From 26bc4bbcd8ad081de53436be657a00ea0cc9efd7 Mon Sep 17 00:00:00 2001
From: Keyun Tong <tongkeyun@gmail.com>
Date: Thu, 1 May 2025 00:30:57 -0700
Subject: [PATCH] Avoid overwriting vllm_compile_cache.py (#17418)

Signed-off-by: Keyun Tong <tongkeyun@gmail.com>
---
 vllm/compilation/backends.py | 8 +++++---
 1 file changed, 5 insertions(+), 3 deletions(-)

diff --git a/vllm/compilation/backends.py b/vllm/compilation/backends.py
index a1570b7eccce9..fcaf4a0f987ab 100644
--- a/vllm/compilation/backends.py
+++ b/vllm/compilation/backends.py
@@ -45,6 +45,7 @@ class CompilerManager:
         self.cache: Dict[Tuple[Optional[int], int, str], Any] = dict()

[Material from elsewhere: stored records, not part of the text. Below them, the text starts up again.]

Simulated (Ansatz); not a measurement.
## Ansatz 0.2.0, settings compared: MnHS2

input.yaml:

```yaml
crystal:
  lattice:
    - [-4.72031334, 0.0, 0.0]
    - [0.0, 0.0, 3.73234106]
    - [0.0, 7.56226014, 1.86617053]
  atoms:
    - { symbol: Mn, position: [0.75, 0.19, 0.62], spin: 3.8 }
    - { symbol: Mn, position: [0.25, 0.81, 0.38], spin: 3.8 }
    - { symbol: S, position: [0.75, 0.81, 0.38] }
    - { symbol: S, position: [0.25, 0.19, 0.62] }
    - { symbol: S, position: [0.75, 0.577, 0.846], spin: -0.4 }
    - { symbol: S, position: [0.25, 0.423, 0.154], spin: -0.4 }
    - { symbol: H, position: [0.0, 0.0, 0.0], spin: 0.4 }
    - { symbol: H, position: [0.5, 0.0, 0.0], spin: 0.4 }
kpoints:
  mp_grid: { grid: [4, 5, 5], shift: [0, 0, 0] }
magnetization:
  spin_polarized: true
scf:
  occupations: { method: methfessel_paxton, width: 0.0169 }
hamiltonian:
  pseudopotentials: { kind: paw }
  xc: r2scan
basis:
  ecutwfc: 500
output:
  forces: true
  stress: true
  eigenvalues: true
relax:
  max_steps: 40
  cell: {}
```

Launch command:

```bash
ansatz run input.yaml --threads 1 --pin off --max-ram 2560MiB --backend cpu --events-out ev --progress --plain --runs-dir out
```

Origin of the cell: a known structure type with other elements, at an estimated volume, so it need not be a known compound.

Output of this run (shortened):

         cls = InductorAdaptor if use_inductor else EagerAdaptor
         self.compiler = cls()
+        self.is_cache_updated = False
 
     def compute_hash(self, vllm_config: VllmConfig) -> str:
         return self.compiler.compute_hash(vllm_config)
@@ -66,11 +67,11 @@ class CompilerManager:
                                        disable_cache=disable_cache)
 
     def save_to_file(self):
-        if self.disable_cache:
+        if self.disable_cache or not self.is_cache_updated:
             return
+        printer = pprint.PrettyPrinter(indent=4)
+        data = printer.pformat(self.cache)
         with open(self.cache_file_path, "w") as f:
-            printer = pprint.PrettyPrinter(indent=4)
-            data = printer.pformat(self.cache)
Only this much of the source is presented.